Tuesday, April 21, 2015

Borut Krzisnik, Valse Brutal

As I noted last April 2, 2014 (see that post), Borut Krzisnik composes music that is winningly biting and brusque, brutal in engaging ways. It is true of the last one, Stories from Magatrea, and it is true, perhaps even more so, of his latest Valse Brutal (Claudio Contemporary 6006-2). He is relatively young (b. 1961), apparently hails from Slovenia, and is very talented.

Valse Brutal includes seven interrelated movements/pieces that convincingly create a virtual orchestra from extensive orchestral samples. What makes it all work well sonically is the widely diverse orchestral sound excerpts of strings and other instruments playing expressively in both conventional and unconventional ways, things that live orchestras are called upon to do in avant orchestral settings today.

The music is a sort of equivalent of "Guernica" and "The Rites of Spring"--it is dealing with the absurdity of war and tends rightly to have a savage quality to it. But it sounds not like Stravinsky or anyone else in its purely musical aspects, though their are prominent rhythmic tendencies that are in the forefront much of the time--in no way, though, derived from the "Rites," but rather parallel to it in its originality.

Instead we get ultra-modern, ultra-expressive music that belongs to the present in its fundamentally new quality but hearkens back to expressive high-modernism in its feeling.

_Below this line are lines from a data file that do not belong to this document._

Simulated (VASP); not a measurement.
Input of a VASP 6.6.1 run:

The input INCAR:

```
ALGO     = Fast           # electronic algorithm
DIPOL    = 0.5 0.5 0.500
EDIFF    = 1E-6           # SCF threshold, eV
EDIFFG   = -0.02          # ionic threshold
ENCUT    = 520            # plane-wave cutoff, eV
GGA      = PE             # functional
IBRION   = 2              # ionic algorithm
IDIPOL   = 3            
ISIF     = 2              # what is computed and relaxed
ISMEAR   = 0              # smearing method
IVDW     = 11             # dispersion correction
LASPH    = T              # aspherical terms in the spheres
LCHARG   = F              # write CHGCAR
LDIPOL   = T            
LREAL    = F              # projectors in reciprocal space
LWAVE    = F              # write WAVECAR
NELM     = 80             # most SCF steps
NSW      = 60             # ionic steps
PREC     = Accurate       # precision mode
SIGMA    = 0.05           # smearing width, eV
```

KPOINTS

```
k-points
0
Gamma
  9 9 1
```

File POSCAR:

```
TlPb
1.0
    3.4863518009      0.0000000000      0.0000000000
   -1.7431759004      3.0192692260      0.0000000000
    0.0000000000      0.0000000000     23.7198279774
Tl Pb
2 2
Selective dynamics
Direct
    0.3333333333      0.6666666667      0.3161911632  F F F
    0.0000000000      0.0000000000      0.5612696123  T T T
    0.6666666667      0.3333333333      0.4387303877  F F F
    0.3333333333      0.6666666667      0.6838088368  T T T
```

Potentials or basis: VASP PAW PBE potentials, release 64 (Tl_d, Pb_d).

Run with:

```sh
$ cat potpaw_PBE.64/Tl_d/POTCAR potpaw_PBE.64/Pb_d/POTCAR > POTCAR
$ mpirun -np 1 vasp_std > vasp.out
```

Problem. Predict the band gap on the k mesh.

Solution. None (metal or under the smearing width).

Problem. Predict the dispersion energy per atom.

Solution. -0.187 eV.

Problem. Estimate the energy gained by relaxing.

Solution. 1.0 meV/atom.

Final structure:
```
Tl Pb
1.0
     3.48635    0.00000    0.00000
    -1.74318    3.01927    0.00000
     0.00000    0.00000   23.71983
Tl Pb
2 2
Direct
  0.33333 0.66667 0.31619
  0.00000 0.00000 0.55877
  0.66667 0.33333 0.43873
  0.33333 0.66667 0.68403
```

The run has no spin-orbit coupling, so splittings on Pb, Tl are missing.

There is a poignancy to the music, a real beauty in its bleakness that I find irresistible. And in a moment you forget that this is a virtual orchestra because the phrasing is so convincing. And the music marks a composer of, dare I say, brilliant invention and imagination.

Anyone who seeks the cutting-edge in modern orchestral music today should listen to this one, preferably more than once. If you have the cash to buy it, by all means I recommend you do. Startlingly excellent!